Levenshtein

class py_stringmatching.similarity_measure.levenshtein.Levenshtein[source]

Computes Levenshtein measure (also known as edit distance).

Levenshtein distance computes the minimum cost of transforming one string into the other. Transforming a string is carried out using a sequence of the following operators: delete a character, insert a character, and substitute one character for another.

get_raw_score(string1, string2)[source]

Computes the raw Levenshtein distance between two strings.

Parameters:string1,string2 (str) – Input strings.
Returns:Levenshtein distance (int).
Raises:TypeError – If the inputs are not strings.

Examples

>>> lev = Levenshtein()
>>> lev.get_raw_score('a', '')
1
>>> lev.get_raw_score('example', 'samples')
3
>>> lev.get_raw_score('levenshtein', 'frankenstein')
6
get_sim_score(string1, string2)[source]

Computes the normalized Levenshtein similarity score between two strings.

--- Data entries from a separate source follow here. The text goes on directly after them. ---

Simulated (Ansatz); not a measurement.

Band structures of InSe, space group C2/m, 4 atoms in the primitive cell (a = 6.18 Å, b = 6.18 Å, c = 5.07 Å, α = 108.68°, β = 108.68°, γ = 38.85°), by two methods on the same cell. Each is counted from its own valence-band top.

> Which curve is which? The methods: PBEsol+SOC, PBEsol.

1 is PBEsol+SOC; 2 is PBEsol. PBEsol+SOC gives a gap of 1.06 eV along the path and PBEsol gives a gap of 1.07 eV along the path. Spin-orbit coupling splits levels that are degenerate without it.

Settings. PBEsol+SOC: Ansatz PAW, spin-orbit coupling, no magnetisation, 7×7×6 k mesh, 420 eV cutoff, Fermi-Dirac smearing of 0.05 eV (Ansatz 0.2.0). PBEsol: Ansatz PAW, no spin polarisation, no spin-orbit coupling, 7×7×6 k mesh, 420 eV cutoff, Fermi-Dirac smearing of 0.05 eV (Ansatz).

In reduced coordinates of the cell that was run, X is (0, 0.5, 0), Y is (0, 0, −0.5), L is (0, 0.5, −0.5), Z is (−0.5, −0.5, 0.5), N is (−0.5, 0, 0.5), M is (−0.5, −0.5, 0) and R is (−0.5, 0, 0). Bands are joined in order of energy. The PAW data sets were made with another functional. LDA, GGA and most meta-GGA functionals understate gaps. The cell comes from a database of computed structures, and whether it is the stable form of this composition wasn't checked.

Parameters:string1,string2 (str) – Input strings.
Returns:Normalized Levenshtein similarity (float).
Raises:TypeError – If the inputs are not strings.

Examples

>>> lev = Levenshtein()
>>> lev.get_sim_score('a', '')
0.0
>>> lev.get_sim_score('example', 'samples')
0.5714285714285714
>>> lev.get_sim_score('levenshtein', 'frankenstein')
0.5